A government-backed Queensland recycling group has been placed into liquidation owing an estimated $213.8 million.

Queensland Recycling Technologies Group (QRT), which operated Brisbane-based outfit Rino Recycling, entered voluntary administration in September after the Clean Energy Finance Corporation called in receivers over debts of about $93 million.

Creditors voted on Thursday to liquidate the group’s eight affected entities.

A report lodged with ASIC by administrators Mark Holland and Anthony Connelly of McGrath Nicol found the group owed about $213.8 million when it collapsed.
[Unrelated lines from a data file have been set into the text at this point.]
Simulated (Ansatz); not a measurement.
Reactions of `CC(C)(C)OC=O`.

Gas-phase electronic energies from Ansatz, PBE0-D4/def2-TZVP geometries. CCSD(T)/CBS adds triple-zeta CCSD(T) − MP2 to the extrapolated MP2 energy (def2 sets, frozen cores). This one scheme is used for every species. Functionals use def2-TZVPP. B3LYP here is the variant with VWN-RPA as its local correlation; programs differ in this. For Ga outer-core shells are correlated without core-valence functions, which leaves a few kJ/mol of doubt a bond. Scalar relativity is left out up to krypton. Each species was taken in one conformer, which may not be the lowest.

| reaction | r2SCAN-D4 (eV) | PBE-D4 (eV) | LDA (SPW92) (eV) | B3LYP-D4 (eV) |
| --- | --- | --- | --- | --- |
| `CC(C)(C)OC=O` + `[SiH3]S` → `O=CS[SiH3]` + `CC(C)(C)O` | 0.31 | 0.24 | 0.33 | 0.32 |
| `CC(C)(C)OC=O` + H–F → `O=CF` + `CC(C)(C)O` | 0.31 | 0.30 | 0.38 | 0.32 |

The CEFC was listed as the first-ranking secured creditor and was owed about $93 million. Investment manager Alceon, a part-owner of QRT, was listed as the second-ranking secured creditor and was also owed about $93 million.

Other secured creditors were owed $2.1 million, employees were owed $1.1 million, mostly in unpaid annual leave, unsecured creditors were owed an estimated $20.4 million, and related parties were owed a further $4 million.

Receivers sold one of the company’s two Pinkenba sites, on Eagle Farm Road, to Brisbane waste rival BMI Group in a $74 million deal completed in February.

Most of QRT’s 111 staff were made redundant on December 19, just days before Christmas.

As of February 28, receivers had collected $73 million for the CEFC through cash in bank accounts, insurance refunds and debtor recoveries, but the report said the lender was not expected to recover all of its money.

The CEFC would need to be repaid in full before any funds could flow to other creditors, leaving little prospect of a return for anyone else.

The administrators said the group’s failure followed “several operational issues” after its new recycling plant began operating in late 2023, as QRT tried to ramp up production.

Revenue from recycled products stagnated between the 2023 and 2025 financial years as the company “faced difficulties commercialising recovered and recycled materials” and saw limited opportunities tied to government infrastructure projects.

Directors blamed the losses on market and policy settings that did not provide enough support for reliable end-markets for recycled materials, as well as failed negotiations between QRT’s secured lenders over continued funding.

They also pointed to landfill levy exemptions and other policy settings that made landfill cheaper for some waste streams and weakened the competitiveness of recycling.

The report said the group was also hit by rising rent, insurance and overheads, along with growing interest costs on its debt to the CEFC and Alceon.

QRT recorded a net loss of $38.9 million in the 2025 financial year.

Administrators also said the company had struggled to agree on a repayment plan with the Australian Taxation Office over about $3.5 million in unpaid PAYG tax accrued over two years.

QRT’s second Pinkenba site, on Main Beach Road, has not yet been sold and remains under negotiation after one offer was received for the transfer of its lease and environmental permit.

A BMI Group spokesperson said the company hoped the construction and demolition waste plant could restart next month, when it would begin recruiting staff.

“The plant requires significant expenditure to restore it to operational use so that it can make an ongoing contribution to the circular economy,” the spokesperson told The Courier Mail.

“Our efforts to date have focused on removing stockpiled waste from the site and thoroughly cleaning and refurbishing key items of plant.”

In a letter to investors last month, Alceon said it had “deep disappointment with this outcome for both investors and ourselves.”

“The managers and the broader Alceon team invested alongside you and also contributed a further $13m in seeking to move the business to sustainable profitability, which will not be recovered,” the letter said.

The administrators said that while most creditors other than the CEFC were not expected to recover any funds, former employees could at least seek some of their unpaid entitlements through the government’s Fair Entitlement Guarantee scheme.

SkyNews.com.au approached directors Edward Bull, Todd Pepper and Timothy Cossart for comment.